So basically your GM, a person who I will assume does not have my particular ethnic history and background, rigged your encounter that the orcs would act in certain awful ways.

Do you not see how this
1) reflects on.... your GM's handling of things, and
2) might be more than a little bit uncomfortable to people who might be at your table who orcs have regularly been created to be stereotypes of?

If I was in an OSR campaign built with the Bad Old Days ideas baked in, me personally as a player would most likely be defined as happily following an Evil god and a member of an Always Evil race. I'm culturally deviant in ways that I have no power to change. And that isn't necessarily obvious to others at the table.
A huge part of the Bad Old Days is creating a fantasy that the Other is Evil, then going out of its way to fulfill and justify that idea.

I'm sick of it.

I'd like to be able to play in a game sometimes without knowing that there's a good chance I will be reminded that I'm an evil monster. But people keep claiming that it's vitally important that these harmful tropes have to be repeated in ways that directly feeds into a power fantasy that some players have experience with being inherently on the wrong end of.

It was never okay. It was always a bad trope. It needs to be taken to the vets office for one last time. I'm sorry that some people miss it and feel attached to it, but y'all literally scare me and my friends and that's not great for the hobby as a whole. And because we're scared of this stuff, we probably won't tell you... we just sneak away and stop playing.
I do not have your background. My own troubles with being the Other is ways less physical or obvious than that.

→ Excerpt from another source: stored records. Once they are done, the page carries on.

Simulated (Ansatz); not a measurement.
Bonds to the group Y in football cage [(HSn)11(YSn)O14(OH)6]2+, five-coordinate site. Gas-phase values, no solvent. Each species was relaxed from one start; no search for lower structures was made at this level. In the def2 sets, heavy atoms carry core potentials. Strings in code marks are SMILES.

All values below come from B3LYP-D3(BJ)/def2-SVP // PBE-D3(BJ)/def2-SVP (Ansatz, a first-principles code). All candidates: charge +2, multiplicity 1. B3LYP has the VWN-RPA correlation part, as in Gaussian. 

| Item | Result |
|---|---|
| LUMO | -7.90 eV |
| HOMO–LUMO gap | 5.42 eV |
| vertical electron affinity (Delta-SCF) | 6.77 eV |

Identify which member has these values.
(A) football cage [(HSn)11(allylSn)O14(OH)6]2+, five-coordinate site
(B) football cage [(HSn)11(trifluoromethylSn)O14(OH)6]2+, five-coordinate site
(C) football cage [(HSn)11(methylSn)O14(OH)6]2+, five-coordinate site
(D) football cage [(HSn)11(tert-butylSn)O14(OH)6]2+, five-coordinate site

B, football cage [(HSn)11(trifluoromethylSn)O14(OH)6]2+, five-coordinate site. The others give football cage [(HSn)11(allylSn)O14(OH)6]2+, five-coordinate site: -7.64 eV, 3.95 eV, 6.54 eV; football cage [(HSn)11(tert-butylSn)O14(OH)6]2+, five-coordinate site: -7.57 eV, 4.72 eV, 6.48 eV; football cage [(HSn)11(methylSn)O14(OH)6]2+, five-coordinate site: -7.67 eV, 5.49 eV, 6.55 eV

But I agree with you. I have seen too much, and know too much to see it any differently. and due to how my mind works, what was I raised on, I cannot look at this trope as something positive. If people are being scared away because of such a trope....is this not proof enough? Its all fun and games until someone sees themselves in something being demonized. That, and valuing a fictional trope's existence over actual people and how its affecting them isn't a good set of priorities to me.